Kubernetes (K8s) is a Container Orchestration Platform that was influenced by Google engineers experience developing and working with Borg. As many know, Google has been running containers at large scale for more than a decade. K8s is completely open-source, API Driven, written in GoLang, has lots of community support, and hundreds of 3rd party add-ons.
K8s from the outside consists of three major components: etcd cluster, master server(s), and minion worker node(s). It is common to see the master services run on the same nodes as the etcd cluster, which is a distributed key-value store.
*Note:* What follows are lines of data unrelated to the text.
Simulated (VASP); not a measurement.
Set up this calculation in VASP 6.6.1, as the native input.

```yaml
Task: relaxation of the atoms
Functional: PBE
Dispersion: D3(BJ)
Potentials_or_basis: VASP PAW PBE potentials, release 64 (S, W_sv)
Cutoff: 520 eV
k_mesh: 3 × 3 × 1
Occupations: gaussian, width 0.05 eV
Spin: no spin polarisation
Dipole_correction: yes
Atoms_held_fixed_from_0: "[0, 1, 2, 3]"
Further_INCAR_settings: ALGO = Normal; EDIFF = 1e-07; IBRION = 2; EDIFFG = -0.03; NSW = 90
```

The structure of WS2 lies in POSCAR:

The master server runs the API, the Controller Manager, and the Scheduler. The API uses the etcd service to store any state related to running K8s. This includes the nodes in the cluster, what containers are running where, what volumes are attached to containers, secrets, config maps, etc. The controller manager embeds the core control loop for K8s, and constantly tries to make the real-world match the expected state. The scheduler is used to ensure that pods are scheduled according to their affinity, maintain data locality, etc.
The minion worker nodes are effectively the pool of resources that can be consumed by running containers. Each minion should have K8s labels designating its failover zone, and name. You can make use of these labels by defining affinity when distributing containers across the system.
In K8s, a container or a specialized group of containers, are collectively run in what is called a Pod. Each Pod runs on a single minion host with an overlay network, and thus has its own IP address. It's common to run many similar pods for load and redundancy spread throughout the minion hosts.
While it is possible to create one pod at a time. K8s provides various mechanisms for controlling the number of replicas and location of pods, as well as auto-restart on delete/failures. A Replica Set can be defined in place of a pod definition, and the number of replicas becomes a tunable field. If the node is killed and a pod dies, the Controller Manager and Scheduler will work to re-schedule a new pod, until the requirements of the Replica set are met.
Beyond a simple Replica Set, K8s also has the concept called a Deployment. In the current iteration of K8s, the deployment effectively manages replica sets. When rolling out new images via Deployment, a 'green' Replica Set is created, while the old Replica Set is 'blue'; The green Replica Set scales up incrementally, while simultaneously scaling down the blue Replica Set. You can also stand up two equal size Replica Sets, cut traffic over, and then delete the old Replica Set, for non blue-green rollouts.
Launching many pods is great, but what about routing traffic to all of the pods as I adjust the replica counts? To handle this, K8s introduces a concept called a Service. A service has a few different types depending on whether load balancing is necessary, and how ports are translated/specified. Routing generally happens via K8s pod labels and selectors.
No matter what type of resource you create in Kubernetes, it can be created with a json or yml file, which can be kept in version control. This is useful for rapid re-deploys, CICD, and tracking changes to pod Definition/Environment over time, for the application.